On May 29, China's National Bureau of Statistics (NBS) released estimates showing rapid growth in average wages for private employers and non-private employers (state-owned companies).

Annual wages paid by private employers increased by 18.3% in 2011 to reach 24,556 yuan. Manufacturing wages were up 20.1%.
Annual wages paid by non-private employers (government and state-owed enterprises) increased 14.3% in 2011 to reach 42,452 yuan. By far, the highest wages reported were in non-private financial services (state-owned banks) at 91,364 yuan and non-private information and computer services 70,619 yuan.
These numbers are not adjusted for inflation.

The China CPI number of 5.4% for 2011 is often offered as the measure of inflation but there is wide variation in price increases depending on which index one looks at. So it's hard to say exactly what inflation is in China. 

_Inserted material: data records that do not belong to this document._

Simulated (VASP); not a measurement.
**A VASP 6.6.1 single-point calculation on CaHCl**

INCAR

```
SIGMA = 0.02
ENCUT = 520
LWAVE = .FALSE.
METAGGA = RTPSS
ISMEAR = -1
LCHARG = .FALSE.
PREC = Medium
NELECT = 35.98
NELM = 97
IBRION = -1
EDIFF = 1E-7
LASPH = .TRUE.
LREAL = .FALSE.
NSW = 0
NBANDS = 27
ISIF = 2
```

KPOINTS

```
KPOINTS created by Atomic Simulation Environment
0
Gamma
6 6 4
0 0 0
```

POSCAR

Wage growth numbers shown above were more than three times faster than reported CPI inflation. However, the growth in wages was only a few percentage points faster than food price growth and similar to the growth in agricultural prices in 2011. Over the past two decades earnings generally rose faster than food expenses, thus cheap food allowed urban Chinese consumers to spend increases in earnings on discretionary items like cell phones, appliances, housing, and cars. These numbers suggest that nominal wages are still rising slightly faster than food prices but the margin has shrunk.

In the 2011 statistical communique, the main price indexes were:
CPI 5.4%
CPI for food 11.8%
ex-factory industrial prices 6.0%
producer purchases 9.1%
agricultural products 16.5%

The money supply (M2) was up 13.6%.

NBS reports the inflation-adjusted increase in non-private wages at 8.5%, much slower growth in real wages than has been reported any year since 2000 (see chart below). Growth was reported at 10% in 2010 and 12%-to-13% most years from 2003 to 2009. Early in the 2000s decade public salaries were jacked up 15% a year.
Blue line shows the inflation-adjusted increase in wages paid by non-private employers in China, 2000-2011. 
Bars show average annual wages. (Source: National Bureau of Statistics).


An article giving an experts' interpretation of the wage data accompanying the articles on the NBS web site  explains that a goal of the 12th five year plan is to increase the amount of income distributed to workers, and all levels of government are reforming wage systems to accomplish this. It says 24 provinces raised their minimum wages by an average of 22%. This matches the average increase in migrant workers wages reported last month by NBS. This growth also is slightly faster than the 20-percent increase in manufacturing wages and 17-percent increase in construction wages. The article also reports that 27 of 31 provinces have issued "guidance wages" in 2011. They are also continuing to issue "allowances and subsidies" to public officials.

Despite the rapid growth in worker earnings, funds are pouring into the coffers of government, state-owned enterprises and state-owned banks. The report says that tax revenue went up 22.6%, more than double the rate of of GDP growth (9.2%). Profits of above-scale industrial enterprises (think SOEs) went up 24.4% in 2011. Thus, more income is in the hands of government and retained earnings of large companies (that are "saved" and not paid out as dividends). Bank deposits held by individuals were up 15.5%, growth that the experts linked to growth in wage earnings.

The experts then explain that rising wages are an increase in costs for Chinese firms. China's plentiful, cheap labor situation has turned into a trend of rising labor costs in recent years, affecting the competitiveness of firms. The article notes that rural migrant workers' nonfarm monthly earnings rose 21.2% and broke through 2000 yuan for the first time in 2011.

Rising wages and other costs and prices suggest a substantial real appreciation of the Chinese currency (RMB). The nominal RMB-Dollar exchange rate appreciated 5.1% during 2011. The U.S. CPI was up about 3% in 2011. Take your pick of the above numbers for what Chinese inflation is. In terms of agricultural products China's increase in prices (16.5%) was slightly faster than the year-on-year increase in the U.S. prices received by farmers index (15%), thus the appreciation in the nominal exchange rate of 5.1% accounted for most of the real appreciation in Chinese ag prices--the main driver of China's agricultural import boom.

There is a trend toward rebalancing but China's not there yet. Imports grew at a faster rate than exports last year, thus the trade surplus shrank. Foreign exchange reserves increased by 11.7%, still fast but slower than the ridiculous 43% increase in 2007. Retail sales were up 17.1% in 2011--about equal to wage growth--but that was slower than the 18.3% increase during 2010 and much slower than the 22.7% increase during 2008.